KellieB 05-04-2005 08:11 AM

Good Morning Ladies! How is your Wednesday starting off? I weighed in this morning and lost 1 pound. Not too bad. I am happy with that considering the fluctuations the week before! How is everyone else doing?

I did get up and do my Crunch fitness tape this morning. It is so cold, that I did not want to walk outside. So I did the tape for 30 mins. I used this tape before when I lost weight before the girls were born. It is not too bad.

Tricia ~ Glad to hear that you had a good time on your trip! I would love to get away, but I don't think it will happen for a while. We have too much going on here.

Lori ~ I hear you about the cookies too! I made some orange slice cookies for dh on Monday. I have done pretty well with them. We actually have about 3/4 of them left, which is rare 2 days later! YEAH!

Well, I think the girls are up to start their day! Have a wonderful day!

Kellie

JaneH 05-04-2005 10:13 AM

Hi and good morning to everyone. Sorry I haven't been on.
I am happy to say that I am down another 2 lbs since I weighed in 2 weeks ago. Slow and steady wins the race I guess.
I am finding that my will power comes and goes. Its easy to pass snacks up at home, but when a coworker brings in donuts its hard to say no.
I haven't figured out how to get excercise into my day yet either. How do you guys do it? Do you get up before everyone else?

busymom2four 05-04-2005 11:35 AM

Good morning ladies!

Well, on official Wednesday weigh in I am down three pounds since last Wednesday. I am super happy about that. I don't actually think I've lost all those pounds this week. I have not had a great week so far. However, I was up that strange pound last week after being SUPER good so I think that last week I was retaining water. That is were most of my weight loss came from.

Okay ladies. I am sick of dieting. I feel ready to just stop. I haven't had such a hard time since I began. I know I've probably said that before, but now it's really true. I don't really want to do this anymore. I just want to eat those doughnuts and melted cheese sandwiches and fatty soups. I want a big old hamburger instead of a salad. I don't want to exercise. Sigh. Yesterday I blew it again. I don't even know how much I ate. Help me ladies! I told my husband that I just want to get pregnant now because I can't diet when I'm pregnant. I even thought...well if I'm pregnant at least 300 calories a day go to the baby. What is wrong with me? Why am I feeling like this?

Tricia--did you ever hit a point like this? What should I do?

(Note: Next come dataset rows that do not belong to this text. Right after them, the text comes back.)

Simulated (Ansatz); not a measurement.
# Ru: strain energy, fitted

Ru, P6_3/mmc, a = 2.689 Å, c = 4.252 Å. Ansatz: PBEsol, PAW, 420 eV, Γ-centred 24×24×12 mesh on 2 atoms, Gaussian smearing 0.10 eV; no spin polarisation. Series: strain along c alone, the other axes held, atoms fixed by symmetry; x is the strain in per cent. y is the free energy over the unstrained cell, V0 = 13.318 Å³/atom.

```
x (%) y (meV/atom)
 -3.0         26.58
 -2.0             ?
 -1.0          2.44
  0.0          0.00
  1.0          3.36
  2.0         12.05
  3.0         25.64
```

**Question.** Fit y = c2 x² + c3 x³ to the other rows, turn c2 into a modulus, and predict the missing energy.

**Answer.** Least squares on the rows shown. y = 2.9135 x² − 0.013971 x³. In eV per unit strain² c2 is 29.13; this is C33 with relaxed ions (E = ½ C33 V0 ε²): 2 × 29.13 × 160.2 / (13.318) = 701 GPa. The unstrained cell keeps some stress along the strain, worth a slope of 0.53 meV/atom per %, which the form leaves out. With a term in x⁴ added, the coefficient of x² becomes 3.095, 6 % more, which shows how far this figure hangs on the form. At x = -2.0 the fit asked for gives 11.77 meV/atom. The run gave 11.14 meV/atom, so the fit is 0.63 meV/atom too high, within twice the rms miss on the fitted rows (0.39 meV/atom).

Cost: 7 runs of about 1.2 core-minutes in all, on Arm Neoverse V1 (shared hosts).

Sorry to be so self centered today. I hope you are all doing okay, too.

Lori

SW: 193
CW: 161.5
PregnancyGW: 148
UltimateGW: 125-130

lucky 05-04-2005 12:36 PM

Lori, I have definately been through what you described - and still go through it sometimes. I've handled those feelings a couple of different ways. There have been times when I knew I had to just muster up my willpower and push through because if I gave in there would be no turning back. Other times, though, I felt more in control and allowed myself the things I wanted just in reasonable portions. I always have to just play it by ear. It seems to get easier and easier because the more I give in the more I realize that I didn't REALLY want whatever it was I THOUGHT I was being deprived of. More often than not I just feel yucky after I've indulged. A little guilty but mostly just physically "blech." So, as I plug along I have more and more of those experiences to draw on and and it becomes a little easier each time to make the right decision.

I'll say this too. When I went on vacation I decided that my goal would be to simply maintain. I made the best choices I could eating out and tried to stay active, etc. but my goal wasn't to lose weight. Having that break from measuring, weighing, counting, etc. really jump started my drive again and, as it happened, my weight loss too. So, I think there is something to be said for giving yourself a break every now and then. Not a week of going back to all the old habits that got us here in the first place, but a controled, reasonable break from the expectation of losing weight. Plateaus are probably the perfect time to give it a try but anytime you are feeling weary of the whole process I think it would be beneficial. Losing weight it hard enough but to have to deal with your mind and body fighting against each other can only make it worse.

You've done great so please don't give up completely. You will be sorry if you did - we always are! LOL.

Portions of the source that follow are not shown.